In speech to Jewish leaders from abroad, Netanyahu calls for ‘policy of partnership’

NY Federation head: Jewish identity is the key

netanyahu and sharansky 370 (photo credit: Sasson Tiram)
netanyahu and sharansky 370
(photo credit: Sasson Tiram)
Israel needs a “policy of partnership” with Diaspora Jewry, Prime Minister Binyamin Netanyahu announced during a speech to Jewish leaders from abroad on Thursday.
Speaking at the conclusion of a two-day strategic planning summit on Diaspora affairs held by his office and the Jewish Agency, Netanyahu reaffirmed Jerusalem and Diaspora Affairs Ministry director- general Dvir Kahana’s statement of the previous day that Israel-Diaspora relations are undergoing a “paradigm shift.”
The government is looking to “create a strategic plan for the upcoming 25 years that will include a common vision and more importantly an implementation of new projects for the Jewish people,” Kahana told Jewish leaders on Wednesday. Israel is committed to allocating “significant resources” to make this possible, he added.
Israel will provide up to one third of the funding for this initiative, which is being planned in close cooperation and after extensive consultations with American Jewish leaders, according to a planning document the Prime Minister’s Office provided to The Jerusalem Post.
“It’s particularly important to embrace this initiative and work together,” and to “create a firm base of identity” in order to combat rising assimilation and alienation from Jewish life in the Diaspora, Netanyahu said.
In 1997, Birthright, a program that brings young Jews to tour in Israel, and receives significant government funding, “pivoted the idea” that Israel was moving from a recipient to a donor, and heralded a cultural change in which Israel could give and contribute to the Diaspora in a direct way, he said.

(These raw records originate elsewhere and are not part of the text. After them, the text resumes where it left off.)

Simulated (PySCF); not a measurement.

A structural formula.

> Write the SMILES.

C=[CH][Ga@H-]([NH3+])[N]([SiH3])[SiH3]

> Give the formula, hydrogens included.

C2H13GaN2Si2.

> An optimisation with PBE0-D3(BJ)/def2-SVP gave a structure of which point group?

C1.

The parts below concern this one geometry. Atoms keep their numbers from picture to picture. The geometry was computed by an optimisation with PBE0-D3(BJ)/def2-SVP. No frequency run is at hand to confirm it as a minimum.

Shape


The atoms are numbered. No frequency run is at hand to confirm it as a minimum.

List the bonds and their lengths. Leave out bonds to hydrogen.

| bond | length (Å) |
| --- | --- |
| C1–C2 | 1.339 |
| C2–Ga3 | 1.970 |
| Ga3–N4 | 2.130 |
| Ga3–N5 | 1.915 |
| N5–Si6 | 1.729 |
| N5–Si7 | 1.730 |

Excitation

Expanding on such programs in collaboration with the Diaspora will serve to make the Diaspora-Israel relationship even more balanced, he said.
“We are charged with the task of securing the Jewish future, which to me means securing the Jewish state for the Jewish people, all the Jewish people,” Netanyahu added. “We are a link in a chain of generations of Jews. We are going for a partnership to strengthen Jewish identity by bringing young Jews to Israel. Kol yisra’el arevim zeh lazeh – all Jews are responsible for one another. We have to secure a common future for the Jewish people.”
Citing Jewish Agency chairman Natan Sharansky’s proposal to reach a compromise over prayer rights at the Western Wall, made after extensive consultations with American Jewish leaders, the prime minister said that such efforts illustrate that Israel seeks to “solve problems not for you but with you.”
Despite facing severe problems, the world Jewish community still has the tools the fix itself, Sharansky told delegates.
Among the issues Sharansky raised were an aging leadership and institutions that are “becoming less appropriate,” as well as “not enough or almost no learning” about Israel, Jewish history and Judaism in Jewish schools.
“The good thing is, that when we start thinking how we can solve [our problems]... we find out that all the tools are there. All the most successful programs are built and all we need [to do] is [figure out] how to use them better.”
John Ruskay, outgoing executive vice president and CEO of the UJAFederation of New York, told the Post that the government’s overtures represent “a huge opportunity for the Jewish people, both in Israel and beyond to work together on the major challenge that faces us.
“As Natan Sharansky has been saying for a long time, Jewish identity is now the driver of everything we care about,” Ruskay said. “If one’s not identified, why care about securing the Jewish state, feeding the hungry in Brooklyn or in Ashdod or in making certain that the next generation can go on Birthright or to a summer camp.
So us coming together on that agenda under the prime minister’s leadership is critical and important and my hope is we can max this opportunity.”
Collaboration with Israel, he added, can be key in “strengthening the fabric and the network of Jewish education for a new environment.
We all live in open societies and the question is how can we strengthen the whole network of education, formal and informal.”
Leonard Saxe, director of the Cohen Center for Modern Jewish Studies at Brandeis University, agreed with Sharansky and Ruskay that an expansion of existing programs is key to preserving Jewish identity. Saxe told the Post he would like to see programs such as Birthright made available to more people.
“Part of it is taking the initiatives that we have and really developing them and bringing them up to scale,” he said. “Basically what we are saying is we have technologies that we know work, we have to get them up to scale, we have to reach out to the people who haven’t yet been engaged. You need to take the platform that Taglit [Birthright] represents and make it available to more people, maybe younger people, older people, couples.”
“Sharansky said: “What was unique in this process is that this time it was done together with the government. This seminar could not take place if it did not have the leadership of the prime minister.
The government is not only acting on behalf of the Jewish people, but in partnership with the Jewish people.”